2020-06-26 Thread Gregory P. Smith
On Fri, Jun 26, 2020 at 6:42 AM Mark Shannon  wrote:

>
> > Let us start from some anecdotal evidence: isinstance() is one of the
> most called functions in large scale Python code-bases (by static call
> count). In particular, when analyzing some multi-million line production
> code base, it was discovered that isinstance() is the second most called
> builtin function (after len()). Even taking into account builtin classes,
> it is still in the top ten. Most of such calls are followed by specific
> attribute access.
>
> Why use anecdotal evidence? I don't doubt the numbers, but it would be
> better to use the standard library, or the top N most popular packages
> from GitHub.
>

Agreed.  This anecdote felt off to me and made for a bad introductory
feeling.  I know enough of who is involved to read it as likely "within the
internal Dropbox code base we found isinstance() to be the second most
called built-in by static call counts".  It'd be better worded as such
instead of left opaque if you are going to use this example at all.  [but
read on below, i'm not sure the anecdotal evidence is even relevant to
state]

Also if using this, please include text explaining what "static call count
means".  Was that "number of grep 'isinstance[(]' matches in all .py files
which we reasonably assume are calls"?  Or was that "measuring a running
application and counting cumulative calls of every built-in for the
lifetime of the large application"?  Include a footnote of if you have you
removed all use of six and py2->py3-isms?  Both six and manual py2->3
porting often wound up adding isinstance in places where they'll rightfully
be refactored out when cleaning up the py2 dead code legacy becomes anyones
priority.

A very rough grep of our much larger Python codebase within Google shows
isinstance *call site counts* to likely be lower than int or len and
similar to print.  With a notable percentage of isinstance usage clearly
related to py2 -> py3 compatibility, suggesting many can now go away.  I'm
not going to spend much time looking further as I don't think actual
numbers matter:  *Confirmed, isinstance gets used a lot.*  We can simply
state that as a truth and move on without needing a lot of justification.

>
> > There are two possible conclusions that can be drawn from this
> information:
> >
> > Handling of heterogeneous data (i.e. situations where a variable can
> take values of multiple types) is common in real world code.
> > Python doesn't have expressive ways of destructuring object data
> (i.e. separating the content of an object into multiple variables).
>
> I don't see how the second conclusion can be drawn.
> How does the prevalence of `isinstance()` suggest that Python doesn't
> have expressive ways of destructuring object data?

...

> >
> > We believe this will improve both readability and reliability of
> relevant code. To illustrate the readability improvement, let us consider
> an actual example from the Python standard library:
> >
> > def is_tuple(node):
> > if isinstance(node, Node) and node.children == [LParen(), RParen()]:
> > return True
> > return (isinstance(node, Node)
> > and len(node.children) == 3
> > and isinstance(node.children[0], Leaf)
> > and isinstance(node.children[1], Node)
> > and isinstance(node.children[2], Leaf)
> > and node.children[0].value == "("
> > and node.children[2].value == ")")
> >
>
> Just one example?
> The PEP needs to show that this sort of pattern is widespread.
>

Agreed.  I don't find application code following this pattern to be
common.  Yes it exists, but I would not expect to encounter it frequently
if I were doing random people's Python code reviews.

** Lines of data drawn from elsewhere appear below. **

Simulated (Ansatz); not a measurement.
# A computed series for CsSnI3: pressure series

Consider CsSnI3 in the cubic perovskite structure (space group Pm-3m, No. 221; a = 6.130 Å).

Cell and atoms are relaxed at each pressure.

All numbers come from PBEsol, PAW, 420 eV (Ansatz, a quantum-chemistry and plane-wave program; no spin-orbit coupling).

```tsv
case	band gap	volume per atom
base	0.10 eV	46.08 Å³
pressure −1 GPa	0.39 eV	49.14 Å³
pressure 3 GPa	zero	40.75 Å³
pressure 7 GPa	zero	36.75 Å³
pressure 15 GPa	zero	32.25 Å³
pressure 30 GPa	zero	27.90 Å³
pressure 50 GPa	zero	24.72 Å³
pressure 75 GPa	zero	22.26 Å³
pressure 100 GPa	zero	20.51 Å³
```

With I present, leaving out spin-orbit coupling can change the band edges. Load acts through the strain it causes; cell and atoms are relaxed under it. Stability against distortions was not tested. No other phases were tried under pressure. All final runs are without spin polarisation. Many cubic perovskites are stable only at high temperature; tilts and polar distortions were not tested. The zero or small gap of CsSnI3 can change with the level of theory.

The supplied "stdlib" code example is lib2to3.fixer_util.is_tuple.  Using
that as an example of code "in the standard library" is *technically*
correct. But lib2to3 is an undocumented deprecated library that we have
slated for removal.  That makes it a bit weak to cite.

Better practical examples don't have to be within the stdlib.

Randomly perusing some projects I know that I expect to have such
constructs, here's a possible example:
https://github.com/PyCQA/pylint/blob/master/pylint/checkers/logging.py#L231.

There are also code patterns in pytype such as
https://github.com/google/pytype/blob/master/pytype/vm.py#L480  and
https://github.com/google/pytype/blob/master/pytype/vm.py#L1088 that might
make sense.

Though I realize you were probably in search of a simple one for the PEP in
order to write a before and after example.